Pelosi on Supreme decision

(House Speaker Pelosi, announced last week that the House of Representatives will vote later this month on a bill that would protect the right to abortion across the country. Below is her statement on the Supreme Court’s decision.)

The Supreme Court’s cowardly, dark-of-night decision to uphold a flagrantly unconstitutional assault on women’s rights and health is staggering. That this radically partisan Court chose to do so without a full briefing, oral arguments or providing a full, signed opinion is shameful.

SB8 delivers catastrophe to women in Texas, particularly women of color and women from low-income communities. Every woman, everywhere has the constitutional right to basic health care. SB8 is the most extreme, dangerous abortion ban in half a century, and its purpose is to destroy Roe v. Wade, and even refuses to make exceptions for cases of rape and incest. This ban necessitates codifying Roe v. Wade.

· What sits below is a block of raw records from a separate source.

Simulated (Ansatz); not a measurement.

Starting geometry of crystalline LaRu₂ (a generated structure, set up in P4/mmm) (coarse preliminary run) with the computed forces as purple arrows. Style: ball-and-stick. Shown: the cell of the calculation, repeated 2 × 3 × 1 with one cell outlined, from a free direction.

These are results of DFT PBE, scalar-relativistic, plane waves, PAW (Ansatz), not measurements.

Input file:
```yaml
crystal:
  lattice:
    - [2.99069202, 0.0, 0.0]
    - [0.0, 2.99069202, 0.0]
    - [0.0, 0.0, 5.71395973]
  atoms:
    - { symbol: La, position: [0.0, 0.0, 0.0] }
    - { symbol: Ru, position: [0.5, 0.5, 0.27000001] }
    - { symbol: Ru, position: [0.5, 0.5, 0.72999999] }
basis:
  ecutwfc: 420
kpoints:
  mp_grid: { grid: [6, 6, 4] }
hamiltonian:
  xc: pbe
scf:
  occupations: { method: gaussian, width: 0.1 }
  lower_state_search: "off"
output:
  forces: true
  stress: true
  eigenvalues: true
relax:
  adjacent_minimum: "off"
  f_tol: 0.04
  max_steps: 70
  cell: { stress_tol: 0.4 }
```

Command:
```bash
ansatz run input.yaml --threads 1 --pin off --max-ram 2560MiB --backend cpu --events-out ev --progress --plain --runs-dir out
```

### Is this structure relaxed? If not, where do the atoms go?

Upon our return, the House will bring up Congresswoman Judy Chu’s Women’s Health Protection Act to enshrine into law reproductive health care for all women across America.

SB8 unleashes one of the most disturbing, unprecedented and far-reaching assaults on health care providers – and on anyone who helps a woman, in any way, access an abortion – by creating a vigilante bounty system that will have a chilling effect on the provision of any reproductive health care services. This provision is a cynical, backdoor attempt by partisan lawmakers to evade the Constitution and the law to destroy not only a woman’s right to health care but potentially any right or protection that partisan lawmakers target.

When the Supreme Court takes up its reproductive rights case this year, we urge it to uphold, as Justice Sotomayor wrote in her dissent, ‘its constitutional obligations to protect not only the rights of women, but also the sanctity of its precedents and of the rule of law.’

Street Heat

The diverse coalition that was instrumental in electing Biden would serve its own interests to actively support the many positive measures – legislative and otherwise – of his administration. So far this coalition, with a few exceptions, has done too little to acquaint and even less to activate tens of millions in support of these measures.  Hopefully, this will change this fall as Biden, Pelosi, and Congressional Democrats attempt to strike a legislative blow against 30 years of neoliberalism and secure legislation – a new New Deal – that will make a difference in the lives of tens of millions.

While I can’t explain why the main organizations and leaders stretching from the center to the progressive to the left haven’t activated their constituencies, standing still shouldn’t any longer be an option. Too much is at stake – jobs, health and child care, climate mitigation, infrastructure renewal, voting rights, and the likely winners and losers in next year’s midterm elections.

On the left, we love to talk about “street heat,” sometimes to the exclusion of other forms of struggle. But at this moment, “street heat” in support of the many progressive and novel features in the $3.5 trillion budget moving through the Congressional reconciliation process is exactly what is missing and urgently needed.

Strategically speaking

Strategically speaking, this isn’t a socialist moment, and it’s mistaken and harmful to think so. The necessary constellation of political-social forces, for one thing, is nowhere near the level of organization and understanding to make socialism a near term possibility.

But it is a moment, notwithstanding immense dangers, when – at long last – the effective political-social forces are growing and maturing to the point where a substantive turn, still within capitalism, toward more democracy, equality, economic sufficiency, peace, and sustainability is within reach.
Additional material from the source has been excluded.